A man holds a banner with a sinking ship of the ruling Fidesz party in front of the state opera in Budapest on January 2.

A man holds a banner with a sinking ship of the ruling Fidesz party in front of the state opera in Budapest on January 2.

Tens of thousands of Hungarians have taken to the streets of Budapest over constitutional and other changes they say dramatically roll back democracy in the country.

The target of their anger is Prime Minister Viktor Orban, who has used his two-thirds "supermajority" control of the parliament to steadily tighten government control over the judiciary, central bank, and the media.

The protesters, shouting "Orban, get lost," massed outside Budapest's state opera house late on January 2 as Orban's ruling Fidesz party held a gala celebration inside.

They also called the prime minister "Viktator," as they accused him of leading the European Union and NATO member nation toward dictatorship.

One of the protesters, trade union leader Kornel Arok, said the constitutional changes and a host of new laws passed in recent months are moving Hungary away from multiparty democracy.

"The main problem with the constitution is that it is destroying the constitutional order, and the new Basic Law is basically a one-party Basic Law," Arok said.

Ignoring Criticism

The changes, which went into effect on January 1, have drawn sharp criticism outside the county, particularly from Budapest's Western partners.

When Orban pushed through new legislation curbing the power of Hungary's independent national bank president and giving more power instead to a government-appointed monetary council, European Commission President Jose Manuel Barroso requested he reverse the measures. Orban ignored the advice.

A man holds up a sign during a protest in central Budapest.

A man holds up a sign during a protest in central Budapest.

He similarly ignored warnings from both the International Monetary Fund (IMF) and Brussels over new regulations giving the government the power to appoint bank deputies.

The government equally brushed off international criticism when it forced scores of the country's judges to take early retirement. The power to replace the judges now rests in the hands of just one person, Judge Tunde Hando, who is the wife of a European Parliament member from Orban's Fidesz party.

The government has weakened the media by using its control of the Media Council to award the frequency of a popular opposition radio station -- Klubradio -- to another company. Journalists in many organizations now complain they face increasing pressure from pro-government editors to limit criticism of the prime minister.

The tightening government control over the judiciary and press prompted U.S. Secretary of State Hillary Clinton last week to write a letter saying Washington has "significant and well-founded concerns" over trends in the country. She urged Orban to protect individual liberties and checks and balances.

Orban's Hungary

Orban, who rose to prominence as a popular anticommunist, has defended his changes as necessary to complete the country's transition to a fully functioning democracy.

But some amendments have raised charges that he is seeking to permanently imprint his own values on Hungary.

Hungarian Prime Minister Viktor Orban

Hungarian Prime Minister Viktor Orban

The controversial changes include renaming the country from the Republic of Hungary to simply Hungary and citing the influence of God and Christianity.

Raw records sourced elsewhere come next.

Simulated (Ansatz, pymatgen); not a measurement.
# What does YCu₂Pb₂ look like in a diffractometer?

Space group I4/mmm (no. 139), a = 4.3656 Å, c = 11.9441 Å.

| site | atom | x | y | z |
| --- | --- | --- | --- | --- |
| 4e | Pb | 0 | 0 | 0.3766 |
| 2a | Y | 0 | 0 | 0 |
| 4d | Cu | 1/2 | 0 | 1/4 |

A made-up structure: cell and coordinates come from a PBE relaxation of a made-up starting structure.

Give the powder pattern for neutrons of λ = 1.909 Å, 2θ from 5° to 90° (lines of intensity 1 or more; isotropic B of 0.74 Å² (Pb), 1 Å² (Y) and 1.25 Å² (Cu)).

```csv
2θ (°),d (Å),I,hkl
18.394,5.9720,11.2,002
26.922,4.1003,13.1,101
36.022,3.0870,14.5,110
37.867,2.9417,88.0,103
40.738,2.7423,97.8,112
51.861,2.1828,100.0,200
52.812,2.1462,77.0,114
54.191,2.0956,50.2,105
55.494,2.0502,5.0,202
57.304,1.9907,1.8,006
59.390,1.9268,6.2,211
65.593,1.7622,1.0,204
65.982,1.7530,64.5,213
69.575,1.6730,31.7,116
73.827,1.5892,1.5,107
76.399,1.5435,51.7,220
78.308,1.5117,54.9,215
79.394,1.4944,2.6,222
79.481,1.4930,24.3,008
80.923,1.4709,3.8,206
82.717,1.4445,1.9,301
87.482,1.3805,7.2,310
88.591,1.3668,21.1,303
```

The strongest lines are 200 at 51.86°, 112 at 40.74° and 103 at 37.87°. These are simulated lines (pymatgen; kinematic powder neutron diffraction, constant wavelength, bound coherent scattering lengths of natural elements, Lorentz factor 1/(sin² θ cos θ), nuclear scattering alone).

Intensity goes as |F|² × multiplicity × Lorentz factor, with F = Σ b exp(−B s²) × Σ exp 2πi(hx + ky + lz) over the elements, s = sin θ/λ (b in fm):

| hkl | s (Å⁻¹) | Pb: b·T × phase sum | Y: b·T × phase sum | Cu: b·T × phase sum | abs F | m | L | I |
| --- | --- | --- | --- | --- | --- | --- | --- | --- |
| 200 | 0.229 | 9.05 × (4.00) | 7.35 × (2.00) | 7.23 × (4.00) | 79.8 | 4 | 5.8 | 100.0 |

Another provision essentially withdraws official recognition and tax-exempt status from more than 300 religious denominations, denying any official place in society for Muslim, Buddhist, or Hindu congregations unless they have operated in Hungary for at least 20 years.

At the same time, the amendments appear to try to preempt debate over abortion by stating that life begins at conception, and to preempt debate over same-sex marriage by declaring marriage a union between a man and woman.

Tumbling Support

In the face of street protests, the question is how long Orban can hang on to the popular support he rode to power in 2010, when he won a landslide victory by promising "a new social contract" and to create 1 million new jobs.

Those 1 million new jobs have yet to materialize, and last month Fidesz's public support fell below 20 percent. Hungary's foundering economy shows little sign of improving. Just before the new year, the international ratings agency Moody's downgraded Hungarian government bonds to "junk" status, indicating investors have lost faith in Budapest's ability to reliably repay future loans.

That makes Budapest more dependent than ever upon the IMF and EU to get through its economic crisis. But both have broken off talks with Orban's government over a new bailout, as they oppose the prime minister's tightening control over the Hungarian National Bank.